By Joe Guillen
The Detroit general pension fund board voted today to fully support the city's restructuring plan, including a requirement that the board establish an oversight committee to watch over investments for the next 20 years.
The board will send letters to its members -- approximately 18,000 active workers and retirees -- urging them to vote "yes" on the city's plan, which would cut their monthly pension checks by 4.5% and, for many, recoup a portion of their annuity savings accounts.
The pension board trustees voted 5-2 to support the plan, which ultimately must be approved by U.S. bankruptcy Judge Steven Rhodes. A trial to confirm the plan is scheduled to start on Aug. 14.
Trustee June Nickleberry, a city worker for more than 25 years, said she voted against supporting the city's plan because she didn't feel comfortable telling workers and retirees how to vote. Nickleberry said she still hasn't decided how she will vote on her ballot.
"I believe it's a good deal. I believe that the attorneys have been working their (butts) off. I'm a union rep so I know about negotiations and how hard it is to keep everything you want," she said. "I just feel uncomfortable with the fact that we're telling people to vote 'yes' on it."
Trustee Wendell Anthony, who is also president of the Detroit NAACP, said he voted to support the city's plan with trepidation. Anthony was not present at today's meeting but participated via a conference call.
"I don't like the plan but in the best interests of the constituents, I vote yes," he said.
The general pension board last week hosted an informational session for members urging them to vote "yes" on the city's plan.

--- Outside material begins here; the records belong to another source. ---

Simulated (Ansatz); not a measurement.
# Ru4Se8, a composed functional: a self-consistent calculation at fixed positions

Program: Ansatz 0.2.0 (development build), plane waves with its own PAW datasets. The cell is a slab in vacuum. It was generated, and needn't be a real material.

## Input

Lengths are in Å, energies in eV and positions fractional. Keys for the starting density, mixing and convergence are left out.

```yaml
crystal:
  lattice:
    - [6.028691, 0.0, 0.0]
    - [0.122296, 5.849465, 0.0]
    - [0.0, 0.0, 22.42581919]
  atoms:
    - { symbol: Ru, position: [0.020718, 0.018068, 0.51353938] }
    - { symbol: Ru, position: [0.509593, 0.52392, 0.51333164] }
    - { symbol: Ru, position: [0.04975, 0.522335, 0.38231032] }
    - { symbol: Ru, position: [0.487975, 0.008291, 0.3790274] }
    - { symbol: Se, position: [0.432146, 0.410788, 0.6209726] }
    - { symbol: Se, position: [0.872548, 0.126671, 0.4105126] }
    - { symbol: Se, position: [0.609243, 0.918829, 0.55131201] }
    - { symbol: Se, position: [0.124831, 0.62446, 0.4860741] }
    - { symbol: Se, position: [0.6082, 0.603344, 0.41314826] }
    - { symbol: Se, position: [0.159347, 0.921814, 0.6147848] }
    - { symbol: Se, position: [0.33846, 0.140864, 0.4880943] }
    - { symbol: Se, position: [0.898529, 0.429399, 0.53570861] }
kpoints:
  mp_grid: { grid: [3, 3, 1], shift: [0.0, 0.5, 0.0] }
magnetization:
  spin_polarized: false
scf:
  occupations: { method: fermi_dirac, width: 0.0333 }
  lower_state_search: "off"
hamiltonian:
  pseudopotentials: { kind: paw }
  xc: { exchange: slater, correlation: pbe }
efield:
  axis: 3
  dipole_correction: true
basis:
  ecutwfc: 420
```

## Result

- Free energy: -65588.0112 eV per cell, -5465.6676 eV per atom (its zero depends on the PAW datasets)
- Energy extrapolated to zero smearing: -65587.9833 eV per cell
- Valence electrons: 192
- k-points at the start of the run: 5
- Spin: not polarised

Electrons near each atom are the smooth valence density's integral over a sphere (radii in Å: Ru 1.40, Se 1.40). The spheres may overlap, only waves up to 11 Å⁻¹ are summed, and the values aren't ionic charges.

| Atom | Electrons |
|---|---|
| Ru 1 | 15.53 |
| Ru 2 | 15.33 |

But conditions on the so-called "grand bargain" -- a pot of money equivalent to $816 million that will help reduce pension cuts -- call on the city's pension funds to provide assurances that it will fully support the city's restructuring plan, including establishment of an oversight committee and terms of an agreement to restore retirement benefits in the future under certain conditions.
Members of the General Retirement System and the Police and Fire Retirement System have until July 11 to return their ballot. If either pension fund rejects the city's offer, funding for the grand bargain would fall apart and retirees would face harsher pension cuts. The Police and Fire system board is expected to vote on the plan Thursday.